New research reveals that investment in farm productivity is a key factor in reducing the growth of global greenhouse gas emissions, providing valuable evidence for climate and food policy discussions
The study by Cornell University and the European Commission’s Joint Research Centre analyzed global data spanning 1961 to 2021. It found that agricultural productivity gains have decisively slowed the rise of greenhouse gas emissions from agriculture and related sectors.
“There are environmental goals that you can achieve while increasing productivity,” said first author Ariel Ortiz-Bobea, associate professor in the Dyson School of Applied Economics and Management, in the Cornell S.C. Johnson College of Business. “We have to take a harder look at the cheapest, most efficient way of achieving those goals – and what we’ve seen in the past is that increases in productivity have also been the driving force for keeping emissions in check.”
Trends in agricultural production and emissions
Since 1961, global agricultural production and emissions have increased, but productivity has risen by 270% and outpaced emissions, which have risen by 45%. Agriculture and other land uses account for around one-fifth of human-generated greenhouse gas emissions, with reductions needed to slow global warming.
Ortiz-Bobea’s findings have implications for policymakers and the direction of agricultural research and development (R&D) in the U.S. and globally.
“If you look at U.S. agricultural productivity, for instance, we’re starting to see a taper that finds its origins in the stagnation in R&D funding over the past four decades,” said Ortiz-Bobea, who is also a faculty fellow at the Cornell Atkinson Center for Sustainability. “In a world with very limited resources, we need to better think about how we can design an R&D policy where we’re setting clear goals for what we want to achieve. Are we trying to produce more? Are we trying to reduce emissions? Can we do it both ways?”
This study builds on earlier research examining the ‘decoupling’ of agricultural production from greenhouse gas emissions. However, previous studies often did not consider the role of farm inputs or connect their findings to economic measures and concepts.
Technological innovations and emission reductions
Ortiz-Bobea and co-author Simone Pieralli used USDA data on agricultural inputs and production across countries, and emissions data from the Food and Agriculture Organization of the United Nations. They plugged the data into an equation that factored in farms’ inputs and outputs, emissions per unit of input, and output per unit of input to determine what had the greatest impact on emissions.
The analysis reveals that technological improvements boosting land efficiency, such as better fertilizers and seeds, are more effective at lowering emissions than improvements in labor efficiency alone.

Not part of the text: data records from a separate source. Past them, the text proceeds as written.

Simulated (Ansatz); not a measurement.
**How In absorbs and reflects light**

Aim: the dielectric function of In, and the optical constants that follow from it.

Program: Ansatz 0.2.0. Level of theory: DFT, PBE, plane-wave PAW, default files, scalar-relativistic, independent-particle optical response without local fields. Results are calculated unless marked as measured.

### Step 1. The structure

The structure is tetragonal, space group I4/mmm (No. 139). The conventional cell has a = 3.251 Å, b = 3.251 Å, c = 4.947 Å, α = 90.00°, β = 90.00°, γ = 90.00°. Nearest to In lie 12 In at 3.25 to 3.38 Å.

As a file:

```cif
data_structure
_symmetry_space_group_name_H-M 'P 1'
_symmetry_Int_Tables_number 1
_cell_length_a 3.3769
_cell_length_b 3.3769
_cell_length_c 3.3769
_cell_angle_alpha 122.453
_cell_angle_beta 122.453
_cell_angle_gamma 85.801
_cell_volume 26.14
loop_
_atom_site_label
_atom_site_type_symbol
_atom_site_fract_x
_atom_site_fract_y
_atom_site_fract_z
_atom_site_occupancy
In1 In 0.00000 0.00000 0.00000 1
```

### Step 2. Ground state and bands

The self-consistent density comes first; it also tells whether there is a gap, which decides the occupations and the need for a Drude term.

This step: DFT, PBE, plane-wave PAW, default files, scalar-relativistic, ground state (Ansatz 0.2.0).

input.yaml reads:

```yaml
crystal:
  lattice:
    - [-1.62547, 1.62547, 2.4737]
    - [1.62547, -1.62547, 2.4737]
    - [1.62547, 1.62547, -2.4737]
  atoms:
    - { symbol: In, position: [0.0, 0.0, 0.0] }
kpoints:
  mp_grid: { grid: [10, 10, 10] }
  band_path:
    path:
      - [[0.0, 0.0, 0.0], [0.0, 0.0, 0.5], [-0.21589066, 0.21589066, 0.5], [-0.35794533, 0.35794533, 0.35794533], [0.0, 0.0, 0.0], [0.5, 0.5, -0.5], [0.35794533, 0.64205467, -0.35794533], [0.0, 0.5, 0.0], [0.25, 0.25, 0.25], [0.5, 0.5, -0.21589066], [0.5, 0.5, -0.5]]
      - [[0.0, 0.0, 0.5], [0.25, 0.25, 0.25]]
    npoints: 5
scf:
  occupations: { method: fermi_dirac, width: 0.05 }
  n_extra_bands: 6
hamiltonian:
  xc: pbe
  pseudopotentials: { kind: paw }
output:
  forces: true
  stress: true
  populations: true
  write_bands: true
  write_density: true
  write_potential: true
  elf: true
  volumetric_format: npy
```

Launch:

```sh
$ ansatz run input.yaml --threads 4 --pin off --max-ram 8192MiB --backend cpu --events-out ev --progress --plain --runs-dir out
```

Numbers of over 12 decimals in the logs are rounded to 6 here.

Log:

While these findings are promising, Ortiz-Bobea noted, “It appears that the direction in which the technology has been changing, at least globally, might actually help decarbonize. But we need another model to really get to the bottom of the trade-offs and to identify an ideal direction for technological change. We don’t know exactly, but we wanted to put our finger on the different directions policies can push.”
Ortiz-Bobea said the study is part of a shift in his work toward research that can inform policy, especially in innovation and technology in the ag sector.
“We want to reduce emissions, we want to increase output – we have these multiple balls in the air, but how do we weigh them?” Ortiz-Bobea said. “And at this juncture, we don’t want to take our eyes off any single ball.”